Tonight I made my favorite Italian Minestrone Soup from one of my “go-to” vegan cookbooks, Cooking The Whole Foods Way by Christina Pirello. I have never been disappointed by any of the recipes I made from this wonderful cookbook, and this includes Christina’s recipe for this awesome hearty soup. I love the way she recalls her dad sitting at the head of the table while enjoying it, with a heel of bread in one hand, a spoon in the other, and intent on not leaving a drop behind. Mmmm!
VEGAN ITALIAN MINESTRONE
From Cooking The Whole Foods Way by Christina Pirello
Makes 4 to 6 servings
-1/4 cup each dried chickpeas, kidney beans and white beans, sorted, rinsed well and soaked together 1 hour
-1 tablespoon extra-virgin olive oil
-2 to 3 cloves fresh garlic, finely minced
-1 onion, finely diced
-2 celery stalks, diced
-2 to 3 ripe tomatoes, coarsely chopped
-1 carrot, diced
-Generous pinch dried basil
-4 cups spring or filtered water (I use about 6-8 cups for a thinner soup)
-1 bay leaf
-1 cup tiny pasta (orzo, acini, pasting), cooked al dente and rinsed
-Several leaves broccoli rapini, diced
1) Drain beans, discarding soaking water. Heat oil in a soup pot over medium-low heat.

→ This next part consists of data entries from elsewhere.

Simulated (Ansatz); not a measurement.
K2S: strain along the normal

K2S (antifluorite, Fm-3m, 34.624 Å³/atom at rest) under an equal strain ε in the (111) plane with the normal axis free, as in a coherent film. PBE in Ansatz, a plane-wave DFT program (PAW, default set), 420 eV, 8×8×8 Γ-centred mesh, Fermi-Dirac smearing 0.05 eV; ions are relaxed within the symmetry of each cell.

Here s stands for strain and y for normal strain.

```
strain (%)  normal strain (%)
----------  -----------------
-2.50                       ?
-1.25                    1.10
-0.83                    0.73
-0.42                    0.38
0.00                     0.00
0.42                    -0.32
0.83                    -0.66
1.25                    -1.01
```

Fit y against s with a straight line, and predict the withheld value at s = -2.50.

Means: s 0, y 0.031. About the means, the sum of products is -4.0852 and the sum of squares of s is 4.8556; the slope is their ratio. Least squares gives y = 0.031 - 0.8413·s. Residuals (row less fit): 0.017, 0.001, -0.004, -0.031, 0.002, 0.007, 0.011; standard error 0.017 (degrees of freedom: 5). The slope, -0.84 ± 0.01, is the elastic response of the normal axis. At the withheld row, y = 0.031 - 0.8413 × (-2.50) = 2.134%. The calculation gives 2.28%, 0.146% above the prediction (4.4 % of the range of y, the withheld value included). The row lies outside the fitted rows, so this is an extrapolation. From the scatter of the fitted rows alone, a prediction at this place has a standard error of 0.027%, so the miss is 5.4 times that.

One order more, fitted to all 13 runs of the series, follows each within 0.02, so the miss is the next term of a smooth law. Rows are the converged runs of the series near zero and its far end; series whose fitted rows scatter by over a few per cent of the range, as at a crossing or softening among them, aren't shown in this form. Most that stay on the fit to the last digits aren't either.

2) Add garlic and onion and a pinch of salt and cook for about 3 minutes.
3) Add celery, tomatoes, carrot, basil and a generous pinch of salt.
4) Cook, stirring, until coated with oil.
5) Add beans, water and bay leaf. Bring to a boil, cover and simmer over low heat until beans are tender, 1 to 1 1/2 hours.
6) Season with salt to taste and simmer 10 minutes more.
7) Remove bay leaf. Stir in cooked pasta and rapini, simmer 1 minute to cook rapini and serve hot.
*Note: You can choose to cook the pasta separately so it wont get too mushy, or you may cook it in the broth (but soup will be much thicker)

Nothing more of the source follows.